A long time ago, when I was a wage slave in a computer company, I figured out two things.
1) People will always be around and therefore I should work in a field that involved communication and people. (Teaching and writing became important parts of my life subsequently.)
2) I should, as much as possible, do things once and get paid lots of times. (I subsequently entered the publishing world – magazines first, then software.)
These activities have, to varying degrees, determined the trajectory of my life for the past 33 years. And a jolly fine life it's been, thank you for asking.

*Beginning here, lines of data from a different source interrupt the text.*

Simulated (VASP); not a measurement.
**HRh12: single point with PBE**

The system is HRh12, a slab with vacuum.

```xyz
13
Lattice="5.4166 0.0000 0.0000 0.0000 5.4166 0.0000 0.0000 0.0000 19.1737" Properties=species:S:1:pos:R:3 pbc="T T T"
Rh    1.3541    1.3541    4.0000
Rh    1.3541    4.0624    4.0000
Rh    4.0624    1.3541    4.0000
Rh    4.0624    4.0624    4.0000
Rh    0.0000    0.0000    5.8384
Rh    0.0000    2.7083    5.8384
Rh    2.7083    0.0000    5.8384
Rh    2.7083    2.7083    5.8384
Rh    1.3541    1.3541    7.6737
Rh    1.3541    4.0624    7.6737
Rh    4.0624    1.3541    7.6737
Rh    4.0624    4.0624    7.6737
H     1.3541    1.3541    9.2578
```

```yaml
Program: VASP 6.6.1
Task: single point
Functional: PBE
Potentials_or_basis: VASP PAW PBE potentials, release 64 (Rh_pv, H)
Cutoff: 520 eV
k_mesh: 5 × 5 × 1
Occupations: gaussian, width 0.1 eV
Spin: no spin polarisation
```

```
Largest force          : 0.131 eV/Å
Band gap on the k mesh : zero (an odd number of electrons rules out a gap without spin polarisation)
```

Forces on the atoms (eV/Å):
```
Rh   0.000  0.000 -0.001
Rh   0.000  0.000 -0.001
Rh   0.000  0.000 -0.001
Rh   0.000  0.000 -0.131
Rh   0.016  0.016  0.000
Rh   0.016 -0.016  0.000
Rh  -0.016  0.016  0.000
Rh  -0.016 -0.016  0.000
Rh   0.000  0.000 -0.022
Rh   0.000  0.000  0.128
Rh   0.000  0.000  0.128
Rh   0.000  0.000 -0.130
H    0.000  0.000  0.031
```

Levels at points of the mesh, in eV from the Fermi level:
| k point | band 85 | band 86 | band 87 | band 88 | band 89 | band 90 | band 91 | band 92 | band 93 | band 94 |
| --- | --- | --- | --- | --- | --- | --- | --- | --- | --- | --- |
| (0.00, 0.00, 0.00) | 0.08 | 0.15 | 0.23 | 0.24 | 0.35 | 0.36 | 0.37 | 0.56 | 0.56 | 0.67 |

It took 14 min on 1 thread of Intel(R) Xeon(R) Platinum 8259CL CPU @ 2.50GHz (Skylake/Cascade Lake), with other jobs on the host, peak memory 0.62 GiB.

But, somewhere along the way, things changed. I found myself giving more and more of my stuff away. I (wrongly) bombed the price of my niche software too far. I found myself cheerfully handing out information and opportunity leads to others. At some point I moved from hoarding and dribbling out my knowledge in exchange for largish sums of money to giving away more and receiving something else in return, friendships and business relationships based on trust and transparency.
I'm not totally stupid, I realise I have to sell something and that something tends to be what's between my ears, my native talents or what I can lay my hands on and package more skilfully than others. It makes for a good life in which all the bits join up rather harmoniously. People, fortunately, know about me and are happy to pay me when they think they can get some value out of me.
I was prompted to write this by a tiny, three-minute, interview conducted in a noisy restaurant by one Suw Charman. She, incidentally, was partly responsible – along with Adriana Lukas and Jackie Danicki – for acting as midwives as I entered the world of blogging at the end of 2004. Her interview was with JP Rangaswami, a man who is a paragon of knowledge sharing. He gets hardly any sleep so has a ton of time to do his job (a very important one at BT), to keep up, to engage with all the 'greats' of the social computing world, and to reflect very deeply on our world, much of which ends up in his blog.
To paraphrase the (short) interview, he pointed out that capturing and keeping knowledge is part of the incentive system in many organisations. But the new generations coming through (and the more enlightened of the older generations) have a more sharing attitude. The core question is: do people want to share? And, by implication, he believes the the answer is, increasingly, "yes". It shows in his behaviour. The benefits show in his reach and influence. And little of this could have happened without him deciding to reach out and share.
And, as I've written many times before, inside an organisation, the benefits are potentially huge. Rangaswami believes that the decision (should we implement social software?) that organisations need to make is akin to deciding whether or not a company should have a telephone exchange. In time, it will become obvious. Like email and mobile phones before, it will take a while to bite (he thinks the transition could be ten years or more) but it will happen without question.